Using a GAN and a ConvLSTM to go from minimap from to champion coordinates: This post was originally published on Medium.
At PandaScore, we built a model to track the positions of each champion in a League of Legends (LoL) game, based solely on images of the minimap. In this more technical blog post, we describe how we achieved this.
PandaScore is the provider of static and real-time data for eSports. We cover a range of video games and tournaments, converting live in-game action into usable data for our customers. These customers range from media outlets, to betting market providers, to eSports teams themselves.
A core part of the work we do involves deep learning and computer vision. This is needed as we take video streams of live eSports matches, and convert them into data describing what is happening in the game.
The League of Legends (LoL) minimap is a great example of this work. For this particular task, our specific goal was to build an algorithm that can ‘watch’ the minimap, and output the (x, y) coordinates of each player on the minimap.
We saw creating this model as a high priority for our customers. Knowing the coordinates of each player in each moment of every game opens up a multitude of possibilities. The information could, for example, allow teams to better understand the effectiveness of their play strategies. It could be also be used to predict when certain events are going to happen in a game. Or it could be used to make more engaging widgets for spectators, with real-time stats.
Our customers expect the data we provide to be extremely accurate. Building a model that would be sufficiently reliable was far from an easy task however. We describe why in the next section.
In the deep learning literature, the type of problem that involves looking at images and locating or tracking objects in that image is generally referred to as object detection, or tracking.
On the surface, our particular minimap problem appears as though it could be easily solved with detection models such as YOLO or SSD. We would just need to label a large dataset of minimap crops with the positions of each champion, and then pass this dataset to one of these algorithms.
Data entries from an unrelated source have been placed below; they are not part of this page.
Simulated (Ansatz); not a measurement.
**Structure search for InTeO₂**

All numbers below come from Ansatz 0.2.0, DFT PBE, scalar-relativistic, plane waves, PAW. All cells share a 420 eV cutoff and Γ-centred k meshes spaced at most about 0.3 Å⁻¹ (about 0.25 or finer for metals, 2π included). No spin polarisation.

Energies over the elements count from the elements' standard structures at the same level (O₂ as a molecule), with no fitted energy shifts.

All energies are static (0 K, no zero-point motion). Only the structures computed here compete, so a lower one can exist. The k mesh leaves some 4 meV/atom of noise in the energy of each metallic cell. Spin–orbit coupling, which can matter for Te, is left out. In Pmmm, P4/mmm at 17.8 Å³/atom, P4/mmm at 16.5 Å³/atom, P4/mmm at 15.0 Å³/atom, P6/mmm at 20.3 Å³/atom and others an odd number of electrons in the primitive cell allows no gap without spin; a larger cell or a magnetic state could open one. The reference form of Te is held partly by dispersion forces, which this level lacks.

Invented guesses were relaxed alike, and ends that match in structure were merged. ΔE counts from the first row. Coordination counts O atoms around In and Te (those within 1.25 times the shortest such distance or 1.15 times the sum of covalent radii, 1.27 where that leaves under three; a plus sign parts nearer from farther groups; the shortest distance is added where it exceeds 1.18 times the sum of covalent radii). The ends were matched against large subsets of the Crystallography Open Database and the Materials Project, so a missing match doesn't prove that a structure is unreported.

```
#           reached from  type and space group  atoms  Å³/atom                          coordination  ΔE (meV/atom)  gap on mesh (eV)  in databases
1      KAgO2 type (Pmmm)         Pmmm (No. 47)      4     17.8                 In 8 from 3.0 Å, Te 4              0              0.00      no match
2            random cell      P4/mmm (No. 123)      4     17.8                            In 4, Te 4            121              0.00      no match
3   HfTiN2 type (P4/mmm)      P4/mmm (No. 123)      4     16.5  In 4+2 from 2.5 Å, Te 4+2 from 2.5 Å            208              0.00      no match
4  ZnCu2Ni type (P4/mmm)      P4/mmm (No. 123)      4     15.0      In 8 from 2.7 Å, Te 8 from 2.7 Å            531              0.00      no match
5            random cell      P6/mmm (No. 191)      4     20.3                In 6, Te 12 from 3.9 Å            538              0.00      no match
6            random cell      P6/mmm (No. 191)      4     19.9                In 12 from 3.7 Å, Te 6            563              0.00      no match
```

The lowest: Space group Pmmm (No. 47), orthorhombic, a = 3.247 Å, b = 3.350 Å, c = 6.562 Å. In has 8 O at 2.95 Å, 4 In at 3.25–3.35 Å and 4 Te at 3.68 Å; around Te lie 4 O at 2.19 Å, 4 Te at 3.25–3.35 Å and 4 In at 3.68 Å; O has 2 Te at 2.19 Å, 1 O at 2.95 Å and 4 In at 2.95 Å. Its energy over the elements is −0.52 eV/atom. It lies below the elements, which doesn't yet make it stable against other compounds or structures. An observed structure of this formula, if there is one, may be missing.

Indeed, this was the approach we tried first. Drawing on previous work on the LoL minimap problem done by Farzain Majeed in his DeepLeague project, we trained an SSD-style model on Farza’s DeepLeague100K dataset, and found it to work quite well on a held-out test set from his dataset.
There was one major problem with this approach however: the model did not generalise to champions not present in the dataset that it was trained on. We needed a model that would work for any champion a player happens to choose — a model that pushes errors if player chooses a rarely-picked or new champion would not be acceptable for customers of PandaScore.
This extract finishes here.